In this post I describe a basic guideline I follow to raise awareness of feature performance degradation in a Ruby on Rails web application; the fundamentals apply to other programming language and frameworks: be aware of the expected traffic, responsible feature delivery and load testing.
Be aware of the expected traffic
A software developer building a feature without knowing its expected load is like a civil engineer building a bridge ignoring its expected load.
When you rebuild an existing application the current traffic should be accessible from logs or analytics. Check with your product owner for an estimated traffic increase; he should know about mail campaigns, tv advertising and other marketing actions targeting your product.
If you are building a new application your product owner should have an estimated expected traffic.

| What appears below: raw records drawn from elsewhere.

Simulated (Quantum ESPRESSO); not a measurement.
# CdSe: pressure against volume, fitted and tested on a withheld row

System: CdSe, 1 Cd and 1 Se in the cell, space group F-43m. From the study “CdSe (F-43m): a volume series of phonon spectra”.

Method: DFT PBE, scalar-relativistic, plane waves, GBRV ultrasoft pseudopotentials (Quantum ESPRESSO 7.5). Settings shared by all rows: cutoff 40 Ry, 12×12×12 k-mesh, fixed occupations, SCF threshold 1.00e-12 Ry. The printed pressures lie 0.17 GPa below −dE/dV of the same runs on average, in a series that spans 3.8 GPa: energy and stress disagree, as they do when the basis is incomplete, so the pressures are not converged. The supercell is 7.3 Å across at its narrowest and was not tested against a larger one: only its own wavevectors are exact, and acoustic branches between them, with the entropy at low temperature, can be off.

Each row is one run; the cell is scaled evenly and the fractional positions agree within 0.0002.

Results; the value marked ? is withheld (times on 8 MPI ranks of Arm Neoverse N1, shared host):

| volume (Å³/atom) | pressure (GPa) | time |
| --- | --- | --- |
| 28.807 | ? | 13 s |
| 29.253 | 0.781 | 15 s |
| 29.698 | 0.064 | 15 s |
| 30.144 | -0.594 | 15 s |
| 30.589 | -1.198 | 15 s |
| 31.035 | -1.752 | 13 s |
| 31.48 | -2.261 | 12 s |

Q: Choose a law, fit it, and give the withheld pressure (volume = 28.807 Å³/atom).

Responsible feature delivery
Deliver a feature and caching as separate steps. First ensure the core functionality works, then introduce the caching and its expiration mechanism.
When you add or change a feature do a before and after check on response times.
Run the Rails application in production mode and pull a production database to your workstation or point to a development server database (watch out for latency), ensure 3rd party APIs are available.
You can use a custom gem (TimeBandit) to add Garbage Collection and memcache information to the log ie.
Completed 200 OK in 680.378ms (Views: 28.488ms, ActiveRecord: 5.111ms(2q,0h), MC: 5.382(6r,0m), GC: 120.100(1), HP: 0(2000000,546468,18682541,934967))
Look at your workstation log and hit the same URLs from master and then your feature branch; if there are increased render times you must investigate.
Sometimes new functionality means more computation and slower response times; that’s ok. Discuss with your team and product owner if there is any possible adjustment to make the feature perform better. This is an engineering task as much as a product liaison task.
Examples of adjustments are:
- move the feature client side to allow the initial page render to be faster
- remove expensive parts and deliver a partial feature
- enable the feature to a subset of users to verify its value before introducing it to a wider audience
all these have repercussions and drawbacks; the best option for you is probably not in the list, your team will have to find it and agree on it.
Sometimes the code has performance bugs; look at database logs to ensure you see queries you expect. Perhaps your ORM is running multiple queries instead of a single more efficient one or maybe you haven’t got indexes for this new feature. Investigate the root cause of any render taking longer then a few hundred milliseconds; be aware that Ruby on Rails startup costs make the very first hit always substantially slower.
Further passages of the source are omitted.